Monday, February 2, 2009

A Last Frontier

Chance of some snow here tonight, but no accumulation is likely.  Being mid-February, that was probably our last chance.  If it doesn't snow in January it's unlikely the next ice age will be dropping in March, so maybe next year, huh?  It did get me to thinking about the Army and being stationed in Fairbanks, Alaska though.
 
For those that don't know, Fairbanks is a small town right in the middle of Alaska. If you've a mental image of snow-capped mountains surrounding cabins, warm yellow glowing windows, with small trickles of smoke walking towards the sky, on a frozen lake with giant christmas tree in the middle, you are sadly fucking mistaken.  If you're looking for picturesque, you might try Anchorage, Denali, Juno, etc. Tall, mountains and evergreens, caribou and moose, and ponds surrounding the airport filled with small planes that have pontoons rather than wheels.

Fairbanks looks a lot like High Point, the place I was born, with a population of about 35,000. Yes, on clear days you can see the alaskan range in the distance, but there is no looming crags, or mouth-agape vistas like you find in Denali.  Instead you find Mcdonalds, Burger King, a small mall, a 14 screen theater, too many bars, car lots, Blockbuster and just about ever other normal small town staple that you probably drive by everday.

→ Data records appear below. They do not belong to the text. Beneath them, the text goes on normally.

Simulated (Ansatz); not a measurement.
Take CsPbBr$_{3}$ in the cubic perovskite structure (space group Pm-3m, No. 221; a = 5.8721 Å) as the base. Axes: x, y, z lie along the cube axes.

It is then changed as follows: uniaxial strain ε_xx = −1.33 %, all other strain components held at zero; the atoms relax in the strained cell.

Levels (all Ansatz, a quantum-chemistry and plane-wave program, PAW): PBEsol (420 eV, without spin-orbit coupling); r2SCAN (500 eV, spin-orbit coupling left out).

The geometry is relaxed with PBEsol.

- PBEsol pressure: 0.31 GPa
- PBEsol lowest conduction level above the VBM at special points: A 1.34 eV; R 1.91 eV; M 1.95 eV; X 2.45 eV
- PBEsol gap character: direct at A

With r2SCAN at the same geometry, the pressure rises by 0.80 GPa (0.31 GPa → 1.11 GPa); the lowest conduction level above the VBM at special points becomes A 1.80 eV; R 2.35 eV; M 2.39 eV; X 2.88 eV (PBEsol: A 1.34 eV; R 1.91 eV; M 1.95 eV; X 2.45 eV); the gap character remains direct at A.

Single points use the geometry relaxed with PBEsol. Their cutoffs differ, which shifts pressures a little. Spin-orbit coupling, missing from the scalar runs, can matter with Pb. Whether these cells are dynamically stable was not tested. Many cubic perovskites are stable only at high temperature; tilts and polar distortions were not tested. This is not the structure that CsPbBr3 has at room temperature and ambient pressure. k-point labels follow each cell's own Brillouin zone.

What makes my mind return to it isn't the glaring differences, but the small peeks behind the curtain that during the course of a normal, ho-hum kind of day, alerted me to the fact, "yes, Todd, you are in Alaska".  I would Frequently see 7 foot tall moose walking across the lawn of the local Burger King.  Though it was too bright in town, many times on training exercises with my unit, out in the wilderness, we could see the Aurora, and I swear to God it looked 10 feet away and so vibrant I could actually 'hear' the lights as they folded and blended like nothing that I've ever seen.  In the winter, in the parking lot of my barracks, it would be about 20 below zero and the ice crystals would actually stop in midair as the street lights shone down and through them it looked like giant pillars of light reaching 100 feet in the air. Rabbits were the size of bulldogs.  Metal posts in every parking space offered outlets in which to plug in an extension cord from the front of your car in order to keep the oil pan and battery from freezing.  100,000's of thousands of dollars would be bet each year on when a  small tripod would fall though the ice as the temperatures warmed.  Darkness for months, or twilight rather, as the sun would tease and come just to the horizon threatening to peak over, then slowly rotate through-out the day, taking a lazy lap around the world before settling back into complete darkness again.  People playing golf at 2:00 in the morning because the same fickle sun would not go down in June.
 
Of course what I miss the most is the snow, like clockwork every year. It used to snow here in NC every winter (by snow I mean a legitimate covering of the earth, not this pissant flurrying and small shower stuff we have now) but those days seem to be gone.  Val said maybe we should move to Canada when Kira is older, since we both miss the snow (actual proof of winter) and the fact they are the only country whose economy is thriving right now(along with a surplus budget and universal healthcare, imagine that). I don't know if that will ever happen, but i do think now and then of taking my family up to Alaska during the winter sometime, to see the small things I was talking about. Let them go to the only state that makes fun of Texas for being small. Eat giant pancakes and see the borealis.  Watch a bear on the side of the road and some emerald lakes and sapphire glaciers, so old the oxygen trapped inside them has turned them blue.  Maybe we'll take a sled.